The Twinkie Times

The life and times of a Chinese American. Born a Jersey boy, lived the expat life, attended boarding school (Lawrenceville), converted to a frat boy (Sigma Pi), got an MBA (Columbia), returned to Shanghai China, and back to the East Coast trying to carve out an identity and life as an Asian American twin dad (gulp) in the midst of a "tertial/mid life crisis" ©

Tuesday, April 07, 2026

A Masterclass in Dysfunction

 We didn't ask to be heroes.  We were just regular employees showing up to work, trying to do our jobs.  But when the new management team arrived bringing their army of chaos we had no choice but to suit up:


Background
Once upon a time, Englebridge Thacker was a solid player in the technology world of financial services.  Then came the new management team, armed with confidence, disconnected from reality, and ready to make decisions faster than anyone could say "due diligence."  What followed was a corporate implosion so spectacular it's now whispered about on Wall Street as a cautionary tale.

The Leadership Disconnect
The new CIO set the tone early.  For the first global town hall, while hundreds of employees gathered in a grand auditorium, she chose to broadcast from a tiny room in midtown, a mile away from the action.

For the second town hall? She dialed in via phone because nothing says "visionary leadership" like speakerphone charisma.

Meanwhile, decisions were made with zero regard for feasibility or best practices.  Strategy became a game of darts thrown blindfolded. The result? Chaos so thick you could cut it with a butter knife.  Employees bolted at the first chance (resigning, retiring, or being "restructured" out of existence), collaboration died, fear and confusion reigned.  Priorities changed weekly, and accountability was a myth.

The Bottom Line
Englebridge Thacker's downfall wasn't inevitable, it was engineered by leadership choices that ignored fundamentals.  This is what happens when vision isn't paired with execution, and when leaders forget that people notice when you phone it in literally.

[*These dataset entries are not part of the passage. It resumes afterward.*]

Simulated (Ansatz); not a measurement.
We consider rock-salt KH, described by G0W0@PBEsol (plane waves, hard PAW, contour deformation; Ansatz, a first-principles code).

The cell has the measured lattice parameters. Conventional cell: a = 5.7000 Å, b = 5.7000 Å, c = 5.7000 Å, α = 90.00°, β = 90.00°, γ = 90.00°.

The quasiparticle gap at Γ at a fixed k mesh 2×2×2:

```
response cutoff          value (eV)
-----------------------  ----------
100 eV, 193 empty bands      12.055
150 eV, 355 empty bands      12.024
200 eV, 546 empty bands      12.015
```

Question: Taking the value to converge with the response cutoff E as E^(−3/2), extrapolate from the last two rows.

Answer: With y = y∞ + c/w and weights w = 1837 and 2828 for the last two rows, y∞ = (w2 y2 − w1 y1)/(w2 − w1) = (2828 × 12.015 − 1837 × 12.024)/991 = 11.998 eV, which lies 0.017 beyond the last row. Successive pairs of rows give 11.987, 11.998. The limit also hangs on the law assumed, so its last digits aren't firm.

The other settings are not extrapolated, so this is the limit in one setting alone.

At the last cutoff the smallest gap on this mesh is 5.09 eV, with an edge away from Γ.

Spoiler alert: Unlike the movies, we didn't get a happy ending. But we did get one hell of a story.

Epilogue: The Snap
The final blow was when they let our Captain go - the heart of our team, the one who actually believed we could turn this ship around.  That was the last straw for me, I had to escape the wreckage with my sanity (mostly) intact.

Now only Widow and Strange remain, still fighting the good fight.  They're the real heroes, the ones who stayed behind, navigating the chaos with grit and determination. Power on, you're braver than the rest of us.  Miss you both!